Although data traffic volumes worldwide have exceeded
voice traffic volumes, voice services continue to bring
in several times more revenue than data. Clearly the
market value of voice, combined with the low cost of
transporting data, makes a compelling business case for
converged networks.
The convergence of voice and data on the same packet
network can enable network operators to realize
significant operational and capital cost savings. But
enabling voice and data to co-exist on the same network,
and to realize the related cost savings, requires a
careful balance between network bandwidth-efficiency and
voice service quality. Today, over $600 billion a year
is paid for the predictable quality of the PSTN and
circuit-switched networks. VoIP service providers that
cannot deliver PSTN performance will have a difficult
time winning market share.
Delivering PSTN performance on a VoIP network is not
a simple task, as many network operators have come to
discover. Testing the performance of VoIP networks is a
continuous activity, from initial lab trials to an
in-service production network. If designed and
implemented properly, a testing program can be used to
drive network designs and configurations, and can result
in a network that is optimized for both voice service
quality and network bandwidth efficiency.
WHAT TO TEST FOR
Testing network performance begins with identifying
parameters to be measured and performance objectives.

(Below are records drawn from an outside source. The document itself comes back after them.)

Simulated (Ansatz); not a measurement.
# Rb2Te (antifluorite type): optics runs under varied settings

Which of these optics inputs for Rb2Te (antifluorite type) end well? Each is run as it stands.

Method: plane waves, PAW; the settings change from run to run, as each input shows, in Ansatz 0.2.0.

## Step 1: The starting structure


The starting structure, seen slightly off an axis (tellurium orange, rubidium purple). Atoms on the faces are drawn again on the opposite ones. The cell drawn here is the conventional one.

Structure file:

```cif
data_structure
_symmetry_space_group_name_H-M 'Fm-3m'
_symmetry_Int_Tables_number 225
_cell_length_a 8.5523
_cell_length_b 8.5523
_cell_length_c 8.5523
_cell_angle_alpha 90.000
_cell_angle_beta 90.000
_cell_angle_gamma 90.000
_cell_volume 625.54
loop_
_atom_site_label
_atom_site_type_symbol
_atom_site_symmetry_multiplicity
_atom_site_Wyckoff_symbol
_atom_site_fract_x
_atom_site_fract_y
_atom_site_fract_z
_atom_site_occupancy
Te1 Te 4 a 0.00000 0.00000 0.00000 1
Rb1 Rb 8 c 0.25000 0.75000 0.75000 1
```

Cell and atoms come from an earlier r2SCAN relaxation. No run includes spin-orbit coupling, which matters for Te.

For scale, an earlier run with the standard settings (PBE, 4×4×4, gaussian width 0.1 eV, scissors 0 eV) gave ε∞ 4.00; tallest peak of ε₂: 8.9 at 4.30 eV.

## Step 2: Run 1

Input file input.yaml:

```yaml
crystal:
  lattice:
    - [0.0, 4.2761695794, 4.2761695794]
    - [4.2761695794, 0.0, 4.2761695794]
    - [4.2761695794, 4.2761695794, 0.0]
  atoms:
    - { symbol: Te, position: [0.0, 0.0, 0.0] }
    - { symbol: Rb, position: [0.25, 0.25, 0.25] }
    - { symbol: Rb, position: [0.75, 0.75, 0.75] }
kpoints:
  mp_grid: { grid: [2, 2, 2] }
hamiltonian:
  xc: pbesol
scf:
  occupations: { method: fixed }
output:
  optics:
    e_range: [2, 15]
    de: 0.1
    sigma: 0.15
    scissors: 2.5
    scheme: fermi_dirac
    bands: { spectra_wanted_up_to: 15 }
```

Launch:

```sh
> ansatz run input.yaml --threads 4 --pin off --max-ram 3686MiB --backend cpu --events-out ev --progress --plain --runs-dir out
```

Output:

One approach is to identify which parameters impact a
customer, and then identify the underlying factors that
contribute to those parameters.
Performance testing on the PSTN has traditionally
focused on call completion metrics (such as
answer/seizure ratios) and call duration. This is
understandable since these metrics represent how much
network usage can be billed, and where call quality was
not an issue. However, call quality is an important
issue
for IP telephony, and can directly impact call duration.
This drives the need for testing call quality.
The ITU, in recommendations P.800 and P.830, defines
subjective testing for "listening quality" and "conversational
quality." Listening quality is a one-way phenomenon and
is affected by the clearness, or clarity, and the
loudness of the speaker's voice as it is perceived by a
listener.
Conversational quality is a two-way phenomenon and is
affected by voice delay and echo, in addition to clarity
and loudness. It thus becomes apparent that one must
first test these customer-impacting parameters.
To understand how a network's performance contributes
to these parameters, one must also test the underlying
factors. Underlying factors that impact voice clarity
include encoding and compression, time clipping from a
voice activity detector, concealed and unconcealed
packet loss, and excessive packet jitter (resulting in
dropped packets). PSTN impairments, such as PCM
quantization distortion, are already inherent in the
de-facto standard of "PSTN quality."
Factors that contribute to delay include all
processing delay inherent with packet capture, routing
and queuing; transmission delay; voice
encoding/decoding; and jitter buffering. Factors that
contribute to the effect of echo are an echo signal's
loudness and delay.
While it is important to determine the value of each
of these underlying factors, it is difficult to
determine the customer impact with just a measurement of
an underlying factor. This underscores the need to test
customer performance parameters, such as clarity, in
addition to just packet loss. For example, a two percent
packet loss may or may not be perceived by a customer.
THE BASICS
A basic testing program can begin with five parts:
benchmarking, baselining, detecting impairments,
troubleshooting, and optimizing.
Benchmarking
According to Webster a benchmark is "a standard or point
of reference in judging or measuring quality."
Benchmarking in our industry involves the determination
of performance objectives. This is needed to avoid
costly overprovisioning of a network or
underprovisioning of a network. A network should be
designed to meet objectives.
Benchmarks may be set by the limits of customer
acceptance as determined by subjective testing, by
comparison with the PSTN or other standard-bearer
network, or by established industry standards.
Subjective testing is very difficult and expensive, so
one should turn to previous work in setting benchmarks.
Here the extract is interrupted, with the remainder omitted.